I highly recommend making sure your tip up has an adjustable trip bar or tripping mechanism. This will allow you to set the tip up for a light or heavy trip. If you’re targeting small panfish, you’ll set the trip for light bites. If you’re targeting larger fish—such as pike—you’ll set the trip for heavy bites.
Finally, before purchasing a tip up check you’re local fishing regulations. Some states limit the number of lines you can fish under the ice at once.
Whether or not an ice fishing shelter is an optional piece of ice fishing gear is really a matter of opinion, but most recreational anglers manage without one. If, however, you’re an avid angler who spends winter weekends hard water fishing, then a quality ice shelter is worth its weight in gold.
A good ice shelter provides protection from harsh winter elements including wind, rain/snow and even the sun. A lot of anglers don’t realize that on sunny winter day the reflection off the ice will get you quicker than the cold. At the end of the day, the biggest benefit of using an ice shelter is that is extends the time you’re able ice fish.
There are various styles of portable ice shelters. The two most popular are Flip-Overs and Hubs (tents).
|Hub ice shelters are light weight, sturdy and provide ample space for groups of 4 or more people. They're ideal for a day on the ice with family and friends.|
|Flip over ice shelters can accomodate 1 to 2 anglers and are designed to be highly portable. They're easy to set up and easy to move around from one fishing hold to the next.|
Neither the hub nor the flip over is necessarily better than the other, they’re just different. Below we’ll explore the advantages and disadvantages of each.
Hub Ice Shelter
Hub shelters, sometimes referred to as pop-up shelters, have a tent like structure supported by poles and durable fabric that is nearly impervious to the elements. The walls of the hub shelter bow out at an angle to provide anglers more room to move about. Although relatively lightweight, a hub shelter takes a while to setup and is really designed to stay in one place. If you plan on fishing in the same spot all day, a hub shelter is a good option.
Flip-Over Ice Shelter
Flip-over shelters have a sturdy frame that “flips” up like a convertible top. They’re durable, weather resistant, and best of all quick and easy to set up. Even though they’re heavier than hub shelters, flip-overs are attached to a tub sled and can easily be moved across the ice from one spot to the next by a snowmobile or ATV. Flip-overs are cozy and compact. They typically have space for no more than two anglers, although some models can hold up to four.
Ice Shelter Materials
Even if two ice shelters look the same, they may not be the same. When purchasing an ice shelter you want to pay attention to what material it’s made of. Ice shelters can be made from a number of materials, primarily nylon, cotton, polyester and canvas. When evaluating shelter material you want to focus primarily on thickness and thermal technology.
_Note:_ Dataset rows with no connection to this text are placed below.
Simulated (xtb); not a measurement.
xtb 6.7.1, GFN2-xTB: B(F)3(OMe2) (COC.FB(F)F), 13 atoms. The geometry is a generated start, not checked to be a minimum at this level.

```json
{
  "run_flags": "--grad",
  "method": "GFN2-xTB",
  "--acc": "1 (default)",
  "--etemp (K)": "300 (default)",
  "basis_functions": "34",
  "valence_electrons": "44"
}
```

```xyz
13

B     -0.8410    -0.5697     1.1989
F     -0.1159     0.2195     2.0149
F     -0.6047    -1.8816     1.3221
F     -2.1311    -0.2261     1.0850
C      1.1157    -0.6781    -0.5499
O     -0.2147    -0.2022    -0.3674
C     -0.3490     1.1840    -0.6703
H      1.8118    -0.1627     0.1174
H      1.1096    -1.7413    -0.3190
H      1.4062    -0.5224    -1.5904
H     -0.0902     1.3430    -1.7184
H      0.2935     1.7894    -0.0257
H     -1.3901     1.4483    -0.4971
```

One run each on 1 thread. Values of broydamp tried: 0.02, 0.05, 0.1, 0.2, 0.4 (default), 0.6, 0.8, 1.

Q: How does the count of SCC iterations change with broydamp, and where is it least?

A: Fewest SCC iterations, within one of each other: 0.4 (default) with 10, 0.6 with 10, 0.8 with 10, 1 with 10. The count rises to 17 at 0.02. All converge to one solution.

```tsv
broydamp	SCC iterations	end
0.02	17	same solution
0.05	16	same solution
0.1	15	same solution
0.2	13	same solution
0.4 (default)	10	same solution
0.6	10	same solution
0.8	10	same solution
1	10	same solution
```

Thicker material is stronger and more durable. It provides protection from the elements and tends to last longer than thinner fabric. The higher the “denier” number (abbreviated “-D”) the thicker the material. A 600-D fabric is going to be three times as thick (and much more durable) than a 200-D fabric. You’re going to pay more for fabric with a higher denier value, but your shelter is going to last longer and provide better protection.
Is the ice shelter using a good thermal fabric? Some don’t. If you’re fishing in cold, windy conditions, you want a shelter that uses a high quality thermal fabric. In the short run, a thermal shelter will cost you more. But you’ll quickly make up the difference in lower heating costs from running a propane heater non-stop to stay warm. It’s no fun ice fishing when you’re freezing your but off. Invest in a shelter that will keep you warm.
Lastly, you want to make sure your shelter is waterproof. Most shelters are advertised as waterproof—and most are waterproof brand new. The question is how long they will remain waterproof. If you purchase a shelter constructed with cheap fabric, its integrity will quickly fade and it’s not going to provide you the protection you want—and thought you paid for.
If you’re going to be on the ice using a shelter, especially if you’re using a larger hub shelter, a portable heater will make your experience a lot warmer and more enjoyable. This is especially true if temperatures fall below 20 degrees Fahrenheit or you plan on taking kids along. You might be able to handle they cold for a while, but they won’t. Bring along a quality heater, and you can extend the duration of your ice fishing adventure from a few hours to a few days.
There are several types of heaters on the market. Each comes with pros and cons. When evaluating heaters for ice fishing you’ll want to consider the following.
|What to consider||Reason|
|BTUs||How big is your shelter? How warm do you want the inside? 4,000-12,000 BTUs is the range you want to consider. For smaller, insulated shelters you can get away with 3,000-4,000 BTUs. For larger, or uninsulated shelters, you'll want a heater in the 8,000-10,000 BTU range.|
|Run time||Run time will determine how long you're able to fish comfortably. Heater run times vary, but you can expect that a 4,000 BTU propane heater operating off a one-pound propane canister will run about 3-5 hours. Heaters that use larger tanks can run longer|
|Portability||This is a big one in my book. You need to balance power with portability. If you're lugging your own gear around, you want a light-weight heater that will run off a one-pound propane canister. If you're towing a sled with a snow mobile, a larger heater and propane tank is fine.|
|Electric vs Propane||Most anglers prefer using a propane heater over an electric heater. Propane heaters are light, powerful and portable. If safety is your ultimate concern, an electric heater is a good option. They don't use oxygen and they can't cause carbon monoxide poisoning.|
|Reliability||If you're a serious ice angler, you want a serious heater. This starts with reliability. Don't mess around with a cheap heater if you're fishing in sub-zero temperatures. Your heater should start right up—even when it's really cold.|
|Safety||Last, but by no means least, is safety. Carbon monoxide poisoning is a real concern, especially if you're using your heater inside an enclosed shelter. Only use a heater that is rated for indoor use. It should be high quality, have tip over protection and an oxgyen depletion sensor (ODS). I'd also recommend a separate carbon monoxide detector.|
I’ve listed the portable heater as a non-essential ice fishing item, but it’s something I always take with me—even if I don’t end up using it. If the weather is nice on the ice, the heater will remain in the back of my vehicle. But I end up breaking it out more often than not.